Congressman Parren Mitchell House
A "beautiful and decent residence" for a Civil Rights activist
Text
1805 Madison Avenue was built around 1886, when the property was first advertised in the Baltimore Sun as available to rent for $35 per month. In July 1888, Benjamin and Rosetta Rosenheim purchased the home and moved in with their two young children. Benjamin was a lawyer with an office at 19 East Fayette Street. When Rosetta needed help at home in January 1889, the Rosenheim household placed an advertisement in the Sun seeking a “White Girl, from 15 to 17 years to nurse two children, aged 2 ½ and 4.” Similar advertisements appeared again in June 1889 and March 1890 seeking a caretaker for the two children. The family didn’t stay long, however, and on May 29, 1893, Benjamin and Rosetta Rosenheim sold the home to Julia Gusdorff.
The home sold again in 1902 and 1914. In the late 1910s and early 1920s, many of the German Jewish immigrants who had occupied the Madison Avenue homes for the past couple decades began moving northwest into new neighborhoods like Park Circle northwest of Druid Hill Park. Replacing these residents were African Americans home-owners and tenants. In 1923, Keiffer Jackson, husband of the well known civil rights activist Lille Mae Carol Jackson, purchased 1805 Madison Avenue for $3200.
Lillie Mae Carroll and her husband Kieffer Jackson never lived at 1805 Madison Avenue but rented the property to African American tenants from a wide range of backgrounds. In February 1928, Frank H. Berryman, the manager of William “K.O.” Smith and K.O. Martin, publicly sought to “arrange either local or out-of-town bouts for one or both of his fighters” noting managers could reach him at 1805 Madison Avenue. Mrs. Lizzie Futz lived at the house in 1931 when she was quoted in the Afro American criticizing a move by the Baltimore school superintendent to segregate white and black children on a recent field trip to Fort McHenry:
“I honestly think that the principal was unquestionably wrong in asking that the two groups be separated. There was no reason for the separation. School children of today get along better than their elders. It’s such segregation acts that breeds prejudice in the future.”
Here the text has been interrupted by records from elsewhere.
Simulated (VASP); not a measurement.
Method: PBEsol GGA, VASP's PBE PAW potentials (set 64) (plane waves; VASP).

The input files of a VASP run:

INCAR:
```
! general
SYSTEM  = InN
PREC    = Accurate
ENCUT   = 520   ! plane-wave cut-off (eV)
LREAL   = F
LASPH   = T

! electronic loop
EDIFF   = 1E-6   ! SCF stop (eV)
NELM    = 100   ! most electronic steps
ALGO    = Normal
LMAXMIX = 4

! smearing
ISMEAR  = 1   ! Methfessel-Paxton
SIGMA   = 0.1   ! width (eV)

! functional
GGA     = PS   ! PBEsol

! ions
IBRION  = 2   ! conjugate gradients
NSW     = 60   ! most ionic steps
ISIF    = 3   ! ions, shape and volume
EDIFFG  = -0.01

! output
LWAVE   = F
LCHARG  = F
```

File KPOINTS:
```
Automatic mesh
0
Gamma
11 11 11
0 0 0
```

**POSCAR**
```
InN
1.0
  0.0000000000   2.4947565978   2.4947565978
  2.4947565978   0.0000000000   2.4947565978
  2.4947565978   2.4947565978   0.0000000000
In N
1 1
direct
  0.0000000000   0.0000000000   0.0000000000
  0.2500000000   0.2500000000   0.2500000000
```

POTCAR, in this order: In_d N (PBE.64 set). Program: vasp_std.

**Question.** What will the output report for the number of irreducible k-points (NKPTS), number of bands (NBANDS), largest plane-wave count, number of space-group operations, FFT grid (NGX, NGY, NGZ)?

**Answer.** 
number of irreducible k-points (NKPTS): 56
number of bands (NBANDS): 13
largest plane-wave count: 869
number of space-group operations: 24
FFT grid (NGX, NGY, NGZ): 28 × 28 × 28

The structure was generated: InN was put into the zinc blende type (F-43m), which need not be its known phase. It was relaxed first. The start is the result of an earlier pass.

Born in Baltimore on April 29, 1922, Parren James Mitchell moved around as a child. Early on, his family lived on Stockton Street near Presstman Street just south of Saint Peter Claver Church which had stood on North Fremont Avenue since September 9, 1888.
He was seven years old when his family moved into a new home at 712 Carrollton Avenue. The new neighborhood had started life as an elite suburb built between the 1870s and 1880s within a short walk of Lafayette Square or Harlem Park. Prior to the 1910s and 1920s, the population of the neighborhood was largely segregated white (although many African American households lived in smaller alley dwellings on the interior of the district’s large blocks). Segregation in the Harlem Park neighborhood was enforced through deed restrictions, local legislation and even physical attacks on black families that attempted to move into the neighborhood.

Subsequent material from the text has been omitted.